In many fields such as psychology, the thing that we are measuring is not a physical feature, but instead is an unobservable theoretical concept, which we usually refer to as a construct. For example, let’s say that I want to test how well you understand the distinction between the four different scales of measurement described above. I could give you a pop quiz that would ask you several questions about these concepts and count how many you got right. This test might or might not be a good measurement of the construct of your actual knowledge — for example, if I were to write the test in a confusing way or use language that you don’t understand, then the test might suggest you don’t understand the concepts when really you do. On the other hand, if I give a multiple choice test with very obvious wrong answers, then you might be able to perform well on the test even if you don’t actually understand the material.
It is usually impossible to measure a construct without some amount of error. In the example above, you might know the answer but you might mis-read the question and get it wrong. In other cases there is error intrinsic to the thing being measured, such as when we measure how long it takes a person to respond on a simple reaction time test, which will vary from trial to trial for many reasons. We generally want our measurement error to be as low as possible.
Sometimes there is a standard against which other measurements can be tested, which we might refer to as a “gold standard” — for example, measurement of sleep can be done using many different devices (such as devices that measure movement in bed), but they are generally considered inferior to the gold standard of polysomnography (which uses measurement of brain waves to quantify the amount of time a person spends in each stage of sleep). Often the gold standard is more difficult or expensive to perform, and the cheaper method is used even though it might have greater error.

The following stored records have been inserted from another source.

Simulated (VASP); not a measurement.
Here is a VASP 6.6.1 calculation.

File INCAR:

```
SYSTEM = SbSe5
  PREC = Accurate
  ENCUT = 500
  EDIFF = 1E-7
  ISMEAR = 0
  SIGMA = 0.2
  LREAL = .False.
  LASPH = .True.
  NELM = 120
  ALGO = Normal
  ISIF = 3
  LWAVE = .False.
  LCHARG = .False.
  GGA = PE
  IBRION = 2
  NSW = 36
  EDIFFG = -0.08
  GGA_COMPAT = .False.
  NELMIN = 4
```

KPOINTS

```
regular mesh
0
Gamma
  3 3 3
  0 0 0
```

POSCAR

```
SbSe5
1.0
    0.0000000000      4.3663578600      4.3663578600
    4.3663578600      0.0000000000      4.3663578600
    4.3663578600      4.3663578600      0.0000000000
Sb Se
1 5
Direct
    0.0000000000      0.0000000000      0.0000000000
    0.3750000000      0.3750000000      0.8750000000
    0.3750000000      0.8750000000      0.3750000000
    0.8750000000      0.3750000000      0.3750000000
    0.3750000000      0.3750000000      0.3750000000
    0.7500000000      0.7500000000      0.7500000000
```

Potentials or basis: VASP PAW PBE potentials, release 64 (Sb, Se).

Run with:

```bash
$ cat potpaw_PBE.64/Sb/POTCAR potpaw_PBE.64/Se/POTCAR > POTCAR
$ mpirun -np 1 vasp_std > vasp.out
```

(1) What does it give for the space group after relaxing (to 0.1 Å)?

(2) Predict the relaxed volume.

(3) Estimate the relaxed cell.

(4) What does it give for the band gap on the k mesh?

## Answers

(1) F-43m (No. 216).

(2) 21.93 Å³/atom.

When we think about what makes a good measurement, we usually distinguish two different aspects of a good measurement.
Reliability refers to the consistency of our measurements. One common form of reliability, known as “test-retest reliability”, measures how well the measurements agree if the same measurement is performed twice. For example, I might give you a questionnaire about your attitude towards statistics today, repeat this same questionnaire tomorrow, and compare your answers on the two days; we would hope that they would be very similar to one another, unless something happened in between the two tests that should have changed your view of statistics (like reading this book!).
Another way to assess reliability comes in cases where the data includes subjective judgments. For example, let’s say that a researcher wants to determine whether a treatment changes how well an autistic child interacts with other children, which is measured by having experts watch the child and rate their interactions with the other children. In this case we would like to make sure that the answers don’t depend on the individual rater — that is, we would like for there to be high inter-rater reliability. This can be assessed by having more than one rater perform the rating, and then comparing their ratings to make sure that they agree well with one another.
Reliability is important if we want to compare one measurement to another. The relationship between two different variables can’t be any stronger than the relationship between either of the variables and itself (i.e., its reliability). This means that an unreliable measure can never have a strong statistical relationship with any other measure. For this reason, researchers developing a new measurement (such as a new survey) will often go to great lengths to establish and improve its reliability.
Reliability is important, but on its own it’s not enough: After all, I could create a perfectly reliable measurement on a personality test by re-coding every answer using the same number, regardless of how the person actually answers. We want our measurements to also be valid — that is, we want to make sure that we are actually measuring the construct that we think we are measuring (Figure 3.1). There are many different types of validity that are commonly discussed; we will focus on three of them.
Face validity. Does the measurement make sense on its face? If I were to tell you that I was going to measure a person’s blood pressure by looking at the color of their tongue, you would probably think that this was not a valid measure on its face. On the other hand, using a blood pressure cuff would have face validity. This is usually a first reality check before we dive into more complicated aspects of validity.
Construct validity. Is the measurement related to other measurements in an appropriate way? This is often subdivided into two aspects. Convergent validity means that the measurement should be closely related to other measures that are thought to reflect the same construct. Let’s say that I am interested in measuring how extroverted a person is using a questionnaire or an interview. Convergent validity would be demonstrated if both of these different measurements are closely related to one another. On the other hand, measurements thought to reflect different constructs should be unrelated, known as divergent validity. If my theory of personality says that extraversion and conscientiousness are two distinct constructs, then I should also see that my measurements of extraversion are unrelated to measurements of conscientiousness.
Predictive validity. If our measurements are truly valid, then they should also be predictive of other outcomes. For example, let’s say that we think that the psychological trait of sensation seeking (the desire for new experiences) is related to risk taking in the real world. To test for predictive validity of a measurement of sensation seeking, we would test how well scores on the test predict scores on a different survey that measures real-world risk taking.